I’m doing a man cleanse.
I think it is what it sounds like – choosing to not date, to interact with male friends as little as possible, in order to cleanse myself of their energy, and get back to knowing who I am, without their influence. They are not the problem, it is just a time for me to turn inward and cultivate my female relationships.
Why I Do It
First of all, I’m not out here to tell anyone that they should do this. Nobody told me. After over 20 years of never being (truly) alone, it came to me. I needed this. If you’re reading this, this idea came to you too.

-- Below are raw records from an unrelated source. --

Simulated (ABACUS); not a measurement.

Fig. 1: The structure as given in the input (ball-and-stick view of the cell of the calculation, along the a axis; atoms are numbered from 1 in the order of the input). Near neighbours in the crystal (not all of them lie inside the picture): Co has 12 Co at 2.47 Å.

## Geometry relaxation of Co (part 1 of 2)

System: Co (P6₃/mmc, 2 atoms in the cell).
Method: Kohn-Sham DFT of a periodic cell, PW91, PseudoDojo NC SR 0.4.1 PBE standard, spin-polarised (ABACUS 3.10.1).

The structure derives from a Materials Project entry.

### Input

I’m a mature dater. Post divorce. I mention this for context. This means I’m not looking for a soul mate or someone to make a family with. Just someone normal for company. Sounded simple enough, right? 🙂
When I did start dating after divorce, I took frequent breaks, because who can do online dating for long. But this is different. Before I would get off the app for some time, but somehow I often ended up meeting someone, or was seeing someone casually, so even though I didn’t have a boyfriend, I wasn’t truly alone. A man cleanse is different. I am alone. I don’t maintain text flirtations. I had a male friend who kept trying to create a grey area between us (despite me being very clear that I was not interested in anything other than friendship) and in the man cleanse, there is no room for him and his weird energy. I don’t think it’s necessary to cut off all communication with male friends, but I chose to minimize all mine. I noticed that there was an air of “possibility” or gendered charge with each of my male friends (other than work ones), and in my man cleanse state, I didn’t want to waste energy on that. Because the man cleanse is not about men. It is about me. The emotional energy I spend, I spend on me. On my growth. On tuning into myself and feeling my needs. On processing my hurts. On noticing the obligations I feel and choosing whether to entertain them or drop them.
At first I gave myself two months. Then I asked myself if it feels like the right time to re-engage with the male sex. Not date, but just interact. I chose to give myself another month. Now it’s been five.
What I Got Out of It
This time has given me time to process my relationships and also to strengthen my female network. When I came out of my long term marriage, like many parents with little kids, I found myself without any friends. I wanted to have friends again and it’s a little harder to do that as an adult. I found it a little easier to make friends with men and the men I dated usually became one of my closest friends. It’s great to date someone you’re actually friends with. Except for this fatal flaw – whenever you break up, you lose the romantic interest and your closest friend. I had to stop doing this to myself. It was time to make my female acquaintances into friends. To put the effort I previously put into male interactions (with 2 kids, a job and a mortgage, I don’t have a lot of spare time and energy in a week) into my girls. I did, and I feel like I finally have a small network to lean on.
More importantly, I strengthened my relationship with myself. I never lived alone before. After my divorce, I wasn’t in serious relationships, but I seemed to fall into some kind of regular interaction with men very quickly, so I usually felt like when life wasn’t going well, there was at least someone who could provide a short happiness boost, a distraction. I wanted to change that. I wanted to be ok being completely on my own. To face my loneliness, my shortcomings. You really can’t do that when you have the security blanket of someone you know likes you and will come to see you when you feel lonely, someone you can call to help you when you get a flat tire at night, someone you can booty call. I now feel very strong by myself. I’m still in the rebellious stage where I don’t know if I can let any man ever try to clip my wings. And I like it. When I started I wanted to process my emotional baggage so I would be ready for a healthy relationship with a man in the future. Then my objective changed to having a good relationship with myself. And that is the best thing I could have done for myself.
Ending It
A single friend told me that during her thirties she enjoyed her women friends a lot and had a lot of fun with them and didn’t date for a decade. I know that would be too long for me. Honestly, I don’t know when to end this. There are things I miss…. Not the dating, and not the relationship, because I’m finally okay being by myself, giving myself the support I need. I guess there is just one thing I miss. But I still don’t want to become entangled emotionally with a man, so I’m not making the decision to stop the cleanse yet. I know that trusting men is really about trusting myself not to over commit or compromise my needs in order to give them what they need… I guess I have some work to do on myself still.